Abstruct Data Type¶
Array & Linked list¶
Array¶
-
Data are stored continuously in memory.
-
Often fixed size. (but not for dynamic array)
Operation | Time |
---|---|
insert | \(O(n)\) |
remove | \(O(n)\) |
access | \(\blue{O(1)}\) |
find | \(O(n)\) |
Linked List¶
-
Each data is stored in a node scattered in memory.
-
Can be easily extended.
-
Use more space to store pointers to next.
Singly Linked List¶
class Node {
private:
int val;
Node *next;
public:
Node(int = 0, Node* = nullptr);
int retrieve() const;
Node *next() const;
void push_front();
int pop_front();
}
Operation | Time |
---|---|
insert | \(\blue{O(1)}\) |
remove | \(\blue{O(1)}\) |
access | \(O(n)\) |
find | \(O(n)\) |
Doubly Linked List¶
class Node {
private:
int val;
Node *previous;
Node *next;
public:
Node(int = 0, Node* = nullptr);
int retrieve() const;
Node *next() const;
void push_front();
int pop_front();
}
Circular Linked List¶
- The last node stores the pointer to the head node.
Stack & Queue¶
Stack¶
Reverse-Polish Notation
- No ambiguity and no brackets are required.
- Realized by stack.
The stack can be implemented using either an array or a linked list (std::deque
in C++)
- Follows the principle of Last-In-First-OUT.
push()
to add element to the top of stack &pop()

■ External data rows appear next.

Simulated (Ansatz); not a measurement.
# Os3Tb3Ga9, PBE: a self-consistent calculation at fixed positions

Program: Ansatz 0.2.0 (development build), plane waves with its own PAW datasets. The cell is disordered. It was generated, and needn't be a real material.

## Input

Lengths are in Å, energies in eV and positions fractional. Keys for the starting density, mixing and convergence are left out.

to remove the top element.- ALL implemented in \(O(1)\).
class ArrayStack {
private:
std::vector<int> stack;
public:
int size() const;
bool empty() const;
void push(int val) {
stack.push_back(val);
}
int pop() {
int num = top();
stack.pop_back();
return num;
}
int top();
};
class LinkedListStack {
private:
Node *top;
int size;
public:
int size() const;
bool empty() const;
void push(int val) {
Node *node = new Node(val);
node->next = top;
top = node;
size++;
}
int pop() {
int num = top();
Node *tmp = top;
top = top->next;
delete tmp;
size--;
return num;
}
int top();
};
Operation | Time |
---|---|
push() |
\(\blue{O(1)}\) |
pop() |
\(\blue{O(1)}\) |
peek() |
\(\blue{O(1)}\) |
Queue¶
- Follows the principle of First-In-First-OUT.
push()
to add element to the front of queue &pop()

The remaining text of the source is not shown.